Another document I may quote is a manifesto issued by the "Hampstead Evangelical Free Church Council," a joint declaration of the principal Nonconformist ministers of that highly cultivated suburb. It does not purport to vindicate the Churches, yet some of its observations in connection with the war open out a new page of apologetics. These clergymen invite all the citizens of their district, on the ground of the war, to attend church, even if they have not been in the habit of doing so. On what more precise ground? The able lawyer who received this invitation, and forwarded it to me, thought it, not the most ingenious, but the most curious, piece of pleading he had ever known. The citizens of Hampstead were invited to go to church "to offer up to God a sacrifice of praise and thanksgiving for his goodness to us as a nation"! At the very time the eminent preachers were writing this, the darkened city still cowered under the threat of a horrible outrage; the shattered homes and fresh graves of Scarborough and Whitby reminded us faintly of the horrors beyond the sea; the maimed soldiers all over the country, the sad figures of the bereaved, the anxious hearts of a million of our people, were but a beginning of the evil that had fallen on us. We had in fourteen years, since the last war, been obliged to spend a thousand millions sterling in preparation for a war we did not desire, and we were entering upon an expenditure of something more than a thousand millions in a year. All this we had incurred through no fault of ours. And these clergymen thought it a good opportunity to invite us to go to church to thank God for "his goodness to us as a nation."
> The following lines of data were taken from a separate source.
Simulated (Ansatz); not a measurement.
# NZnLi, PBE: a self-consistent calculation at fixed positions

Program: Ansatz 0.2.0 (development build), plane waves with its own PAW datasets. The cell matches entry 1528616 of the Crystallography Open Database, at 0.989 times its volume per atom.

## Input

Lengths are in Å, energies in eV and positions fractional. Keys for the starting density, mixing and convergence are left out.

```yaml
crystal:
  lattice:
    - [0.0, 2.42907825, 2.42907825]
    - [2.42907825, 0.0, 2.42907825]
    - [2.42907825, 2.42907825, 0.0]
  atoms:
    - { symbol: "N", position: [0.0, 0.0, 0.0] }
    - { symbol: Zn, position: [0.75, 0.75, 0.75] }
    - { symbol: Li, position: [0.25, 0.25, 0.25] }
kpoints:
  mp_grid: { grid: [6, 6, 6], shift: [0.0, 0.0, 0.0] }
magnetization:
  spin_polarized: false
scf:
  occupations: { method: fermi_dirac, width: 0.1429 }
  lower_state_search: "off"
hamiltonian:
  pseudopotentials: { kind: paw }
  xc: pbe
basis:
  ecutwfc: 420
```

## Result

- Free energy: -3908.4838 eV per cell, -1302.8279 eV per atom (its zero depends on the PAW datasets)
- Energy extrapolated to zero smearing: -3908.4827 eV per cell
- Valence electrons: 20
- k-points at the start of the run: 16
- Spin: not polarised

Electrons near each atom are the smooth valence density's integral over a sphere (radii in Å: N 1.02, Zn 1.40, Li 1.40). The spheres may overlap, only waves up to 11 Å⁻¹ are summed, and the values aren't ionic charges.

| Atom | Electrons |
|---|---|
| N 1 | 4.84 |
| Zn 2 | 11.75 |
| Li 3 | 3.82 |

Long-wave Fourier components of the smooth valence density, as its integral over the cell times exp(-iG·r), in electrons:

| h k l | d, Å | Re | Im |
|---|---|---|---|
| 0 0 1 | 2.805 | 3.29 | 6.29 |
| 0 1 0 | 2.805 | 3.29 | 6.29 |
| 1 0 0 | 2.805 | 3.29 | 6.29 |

Another manifesto is signed by a body of archbishops and bishops of the Anglican Church. It enjoined all the faithful to supplicate the Almighty on January 3rd to stop the war. This was to be done "all round the Empire." I will not indulge in any cheap sarcasm as to the result, though one would probably be right in saying that, if the end be deferred to the year 1917, they will still believe that their prayers had effect. What it is more material to notice is that the prelates think that "these are days of great spiritual opportunity." It seems that "the shattering of so much that seemed established reveals the vanity of human affairs," and that "anxiety, separation, and loss have made many hearts sensible of the approach of Christ to the soul." It is, perhaps, unkind to examine this emotional language from an intellectual point of view, but one feels that there is a subtle element of apology in it. These spiritual advantages may outweigh the secular pain; may even justify God's share in the great catastrophe. I have examined, and will discuss more fully in the next chapter, the theistic side of this plea. Intellectually, it borders on monstrosity: it is the survival of an ancient and barbaric conception. The notion that "the approach of Christ to the soul" is felt especially in time of affliction is merely a statement of a certain type of emotional experience, while the revelation of "the vanity of human affairs" is sheer perversity. Human affairs have for ages been so badly managed, in this respect, that we cannot in a decade or a century rid ourselves of such a legacy. The real moral is to discover who were responsible for that legacy of disorder and violence, and to put our affairs on a new and sounder basis.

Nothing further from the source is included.